The West has been far too reactive to events on the ground in Ukraine caused by President Vladimir Putin and has let him set the agenda. The U. S. and European Union need to take a more proactive stance to prevent and preempt further Russian aggression, punish Putin and his regime for the damage they have already caused in Ukraine and seek to return to the status quo ante, difficult as that may seem.
For decades, the U.S. never recognized the absorption of the Baltic states into the Soviet Union, and now those countries are members of the EU and NATO. The U. S. must take a similarly principled stand on Crimea, even while currently focused on eastern and southern parts of the country.
If Putin is allowed to get away with his attacks on Ukraine, U.S. credibility will be damaged.
U.S. strategy should shift to preventing Putin's next moves by imposing crippling sanctions against more Russian banks, energy firms and state-owned entities, as well as broader sectoral sanctions. It is a mistake to wait either for Putin to move Russian tanks across the Ukrainian border or for him to disrupt the May 25 election, as U.S. President Barack Obama and German Chancellor Angela Merkel said in their joint news conference May 2. The U. S. has set the bar too high. As a result, Putin has found other means short of full-scale invasion — for the time being, at least — to accomplish his goals.
The outcome of the Russia-Ukraine crisis — and the response of the West — may determine the prospects of democracy for Russia's neighbors and well beyond Eurasia. While Western states have shown some resolve through imposition of visa bans and asset freezes on a limited number of Russian government officials, businessmen and 17 Russian entities, what has been done so far is not enough.

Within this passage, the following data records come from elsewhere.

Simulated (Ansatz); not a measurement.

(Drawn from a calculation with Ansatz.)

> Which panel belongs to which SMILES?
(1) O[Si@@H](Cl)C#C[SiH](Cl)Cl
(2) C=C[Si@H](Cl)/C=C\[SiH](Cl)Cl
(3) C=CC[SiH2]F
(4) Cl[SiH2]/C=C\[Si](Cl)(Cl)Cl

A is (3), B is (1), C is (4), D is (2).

The U. S. must go after more high-level officials and more businessmen close to Putin, such as Gazprom head Alexei Miller, LUKoil head Vagit Alekperov, Federal Security Service head Alexander Bortnikov and Defense Minister Sergei Shoigu. Sanctions against Russian banks and state-owned enterprises, especially any doing business in Crimea, should be adopted, and broader economic sanctions should be considered. As part of an informal Friends of Ukraine Task Force, I joined a number of colleagues in recommending to officials at the State Department and White House the following companies to be targeted: Gazprombank, Vneshekonombank, VTB, Sberbank, Rosoboronexport, Transneft, Novatek, Gazprom and Rosneft. By imposing further sanctions now, the West would aim to preempt, rather than react to, the possibility that Putin will invade other parts of Ukraine or Moldova.
In response to criticism that his administration's sanctions have been too mild so far, Obama has cited his desire to avoid getting too far out ahead of the Europeans on sanctions and instead present a united U.S. -EU response to Putin. To be sure, it is much more difficult for the EU to get agreement among its 28 member states to impose tougher sanctions for various reasons, not least the fact that EU-Russia trade is more than 10 times larger that between the U.S. and Russia. A number of European countries are heavily dependent on Russia for their energy needs, and others simply want to continue business-as-usual and not let the events in Ukraine get in the way of making profits.
For all these reasons, the U.S. has to take the lead. The extra-territorial nature of U.S. sanctions has an impact in its own right: European companies and financial institutions would have to choose between staying in the good graces of the U. S. Treasury Department and doing business with sanctioned Russian enterprises. My bet is that they would choose maintaining good terms with the U. S. Thus, while joint U.S. -EU sanctions are naturally preferable, unilateral U.S. sanctions can deliver a solid punch. The U. S. must not let the aspiration to have unity with the EU on sanctions become an obstacle from doing the right thing now. The EU, I predict, will follow, but only if the U.S. leads. Naming and shaming those holding the EU back should also be considered.
Russia is significantly integrated into the global economy, particularly with Western states. This leaves it vulnerable and gives the U.S. leverage if it chooses to exercise it. This is no time for business as usual.
Putin's appetite will show no limits unless we impose a serious price for his aggression. Other countries with sizable ethnic Russian populations — including Moldova, Kazakhstan and even the Baltic states — will be at greater risk unless Putin suffers serious consequences for what he already has done and is deterred from going further.
If Putin is allowed to get away with his unprovoked attack against Ukraine, a blatant violation of that country's sovereignty and territorial integrity, then U.S. and European credibility will be badly damaged. Allies will not believe in the U.S., enemies will not fear it, and the world will be a much more dangerous place.
If Ukraine, with Western help, is able to fend off Putin's aggression, then freedom in Ukraine —and around the globe — will have scored a major victory against one of the biggest challenges to confront the democratic community of nations. This is about Ukrainians' aspirations to be free, Putin's efforts to deny them that possibility, and the West's willingness to rise to the challenge.